I'm hoping for some tips oh wise mumsnetters. Back story is my Mum is disabled and lives down the same road as me.
Between Christmas and NYE, my Mum was burgled while she was sleeping. She is ok and the local police/support team have been very helpful.
My 9 year old daughter knows that my Mum was burgled. She knows that her Nanny was asleep when it happened and three nights ago she had a nightmare which she wouldn't talk to me about (other than tell me she had a really scary dream)
Walking home from school today, she went very quiet and asked me how to forget a bad dream. I told that maybe the first thing to do would be to share the bad dream so we could then talk it out. She started sobbing and told me that she dreamt that my Mum came to our house and as my daughter went to close the door, a man's hand appeared and then forced his way in and killed my daughter.
She then went on to tell me that that's why she has been sleeping in her sister's bed since (twin sister-and they often climb in to each other's bed so I hadn't clocked this behaviour) She also said that that's why she feels scared when there is a knock at the door and she is worried when Nanny is here with us and not her Dad.
I've reassured her that she is safe; we lock our doors, we have a dog etc but is there anything else I can do to help her get past this or is it just a matter of time?
I think maybe time. Its still very raw for her.
In all honesty I think if my Mum/Nana was burgled in the night I would have nightmares about it. So I sympathise with your daughter.
Talking about it will help. Don't dismiss what she is saying. Saying "but look, you are safe because we do x, y and z" is not going to help her if she doesn't feel safe.

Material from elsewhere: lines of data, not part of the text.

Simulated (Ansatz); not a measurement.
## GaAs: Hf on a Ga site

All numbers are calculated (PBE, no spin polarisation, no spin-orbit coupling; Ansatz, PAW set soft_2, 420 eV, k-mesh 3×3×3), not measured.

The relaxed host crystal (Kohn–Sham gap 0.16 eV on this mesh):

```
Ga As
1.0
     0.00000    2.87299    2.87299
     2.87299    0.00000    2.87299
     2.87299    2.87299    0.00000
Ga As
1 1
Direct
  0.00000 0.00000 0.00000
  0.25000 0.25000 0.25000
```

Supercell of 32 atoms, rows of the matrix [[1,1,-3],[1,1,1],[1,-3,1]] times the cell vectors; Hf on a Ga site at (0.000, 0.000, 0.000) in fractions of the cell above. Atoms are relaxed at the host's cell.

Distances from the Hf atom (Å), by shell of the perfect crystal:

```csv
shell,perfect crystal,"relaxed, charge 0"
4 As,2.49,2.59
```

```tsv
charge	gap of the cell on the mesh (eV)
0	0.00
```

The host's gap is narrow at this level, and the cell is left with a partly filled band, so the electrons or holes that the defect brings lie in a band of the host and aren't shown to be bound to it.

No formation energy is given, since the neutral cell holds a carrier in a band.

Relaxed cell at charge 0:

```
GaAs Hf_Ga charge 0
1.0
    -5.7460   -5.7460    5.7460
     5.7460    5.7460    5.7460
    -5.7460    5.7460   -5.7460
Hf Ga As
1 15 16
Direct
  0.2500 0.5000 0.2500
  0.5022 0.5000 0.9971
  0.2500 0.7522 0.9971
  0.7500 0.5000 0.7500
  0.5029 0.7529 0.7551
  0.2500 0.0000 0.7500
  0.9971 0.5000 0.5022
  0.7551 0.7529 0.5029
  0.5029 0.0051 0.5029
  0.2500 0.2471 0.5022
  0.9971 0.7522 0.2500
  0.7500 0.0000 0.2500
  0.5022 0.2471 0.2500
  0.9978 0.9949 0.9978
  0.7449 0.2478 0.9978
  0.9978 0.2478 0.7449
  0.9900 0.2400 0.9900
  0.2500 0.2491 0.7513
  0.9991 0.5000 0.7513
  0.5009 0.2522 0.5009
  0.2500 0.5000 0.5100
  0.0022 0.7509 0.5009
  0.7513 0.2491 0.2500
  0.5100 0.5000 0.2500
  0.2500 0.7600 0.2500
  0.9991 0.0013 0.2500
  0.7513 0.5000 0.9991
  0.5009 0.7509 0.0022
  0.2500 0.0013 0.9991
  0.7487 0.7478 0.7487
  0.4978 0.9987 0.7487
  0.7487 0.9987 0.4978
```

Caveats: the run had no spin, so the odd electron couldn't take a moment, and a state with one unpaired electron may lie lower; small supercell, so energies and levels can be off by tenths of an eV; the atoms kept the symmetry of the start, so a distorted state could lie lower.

How is your Mum coping? If she's a solid and together as you seem to be then maybe get your Mum to talk to DD about ways that she feels safe - what the police have done to keep her safe, what changes she has made to feel safe, in what ways they make her feel safe.
Don't have the chat with your Mum is she is still nervy though, it could make your DD worse.
Talk to your daughter about things she/you could do that would help her to feel safe. Empower her to tell you, rather than you telling her. Make suggestions, but have it as a two-way conversation.
Talk about the way the mind works aswell. That horrible thoughts are called intrusive and that rather than get rid of them, most people try to block them out by distraction. Teach her some distraction techniques. Give her a million different things she could think about if these thoughts enter her mind (name foods beginning with C, how many different colours can you name, recite your times tables, think about the time when X, Y, Z happened)
- Acknowledge her fears as real
- Empathise and be sympathetic that she is scared.
- Help her verbalise and be reminded in what ways she is safe
- Tell her that the thoughts can just be ignored. Blanked out.
- Teach her how to distract herself
Then, just give her some time.
Thank you FATE Your reponse is exactly what I'd spent hours hunting around the t'internet for. The intrusive thoughts & techniques to distract will be particularly helpful I think.
Just to note, I'm really not that solid & together about it all-I was trying not to waffle on in my OP!